Ryan is Missing His Big Chance
Noah Kristula-Green pokes fun at the Weekly Standard and its editor, Bill Kristol, for their unabashed promotion of a Paul Ryan presidential run. Fair enough. However, it also should be noted that Kristol and the Standard are not alone. Politico reports that the conservative policy elite is “profoundly dissatisfied with the current field” of GOP candidates and thus pines for a fresh face such as Ryan’s.
I share their dissatisfaction, which is why I also have been urging Ryan to run. (Unfortunately, he didn’t listen to me!) Because of his intelligence, his convictions and his studiousness, I believe that Ryan has a unique and rarified ability to make the case against Obama, while uniting the disparate center-right factions.
A Ryan candidacy, moreover, would have seriously shaken up the race and made the ultimate GOP standard-bearer -- even it wasn’t Ryan -- a better and stronger nominee. (Remember the Obama-Hillary race in 2008 and how it generated enthusiasm and excitement for the Dems?)
Other pundits and analysts agree with this assessment, but think that it's premature for Ryan to risk his political career on a difficult presidential run.
Philip Klein, for instance, thinks that Ryan made the right decision. He “still has plenty of years to run for president,” Phil argues. “In fact, even if he waited until 2032, he’d still be younger than Mitt Romney is now.”
This is literally true, of course, because Ryan is just 41 years young. But in fact, a prospective presidential candidate doesn’t really have his entire life to run for the presidency. He has a small and fleeting window of opportunity in which to make his case to the American people.
Indeed, a convergence of the man and the moment happens rarely in politics; and when it does, a politician had better be prepared to act. Otherwise, he’ll quickly be discarded and forgotten. In the digital age especially, the public’s attention span is short; people are fickle and impatient. They want what’s fresh and new, not stale and old.
Certainly, this helps to explain how Barack Obama went from being an obscure and little known state senator in 2004 to becoming the President of the United States in 2008.
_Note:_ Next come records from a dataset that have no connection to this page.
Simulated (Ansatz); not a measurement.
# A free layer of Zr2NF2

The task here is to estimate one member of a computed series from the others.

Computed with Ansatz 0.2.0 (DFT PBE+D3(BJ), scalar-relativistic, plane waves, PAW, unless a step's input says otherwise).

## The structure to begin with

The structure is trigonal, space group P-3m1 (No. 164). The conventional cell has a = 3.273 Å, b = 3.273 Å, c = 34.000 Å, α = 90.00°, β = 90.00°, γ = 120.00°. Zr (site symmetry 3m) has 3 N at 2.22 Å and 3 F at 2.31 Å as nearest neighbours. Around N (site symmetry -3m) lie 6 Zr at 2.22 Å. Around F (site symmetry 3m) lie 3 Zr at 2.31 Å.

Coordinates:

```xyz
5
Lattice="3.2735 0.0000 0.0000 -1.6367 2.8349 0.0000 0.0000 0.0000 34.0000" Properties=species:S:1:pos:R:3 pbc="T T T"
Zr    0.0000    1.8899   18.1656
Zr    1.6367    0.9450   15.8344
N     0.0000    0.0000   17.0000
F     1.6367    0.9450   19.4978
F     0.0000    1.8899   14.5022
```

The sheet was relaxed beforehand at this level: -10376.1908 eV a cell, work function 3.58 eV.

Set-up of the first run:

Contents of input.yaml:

So by 2032, unfortunately, Ryan likely will be yesterday’s news. Politically speaking at least, he might be little more than an aging, career politician whose time has passed. The same set of unique public policy issues and historical circumstances which made a Ryan presidential candidacy so compelling in 2012 likely will no longer be in play. America will have moved on; and so, too, will have Ryan.
Bill Clinton and Barack Obama understood this dynamic. They understood the nature of American politics in the digital age. That’s why they ran for the presidency when many political “experts” counseled that doing so was a fool’s errand. Clinton and Obama disagreed; and, as a result, they made history. Paul Ryan’s time may have come and gone. I hope not.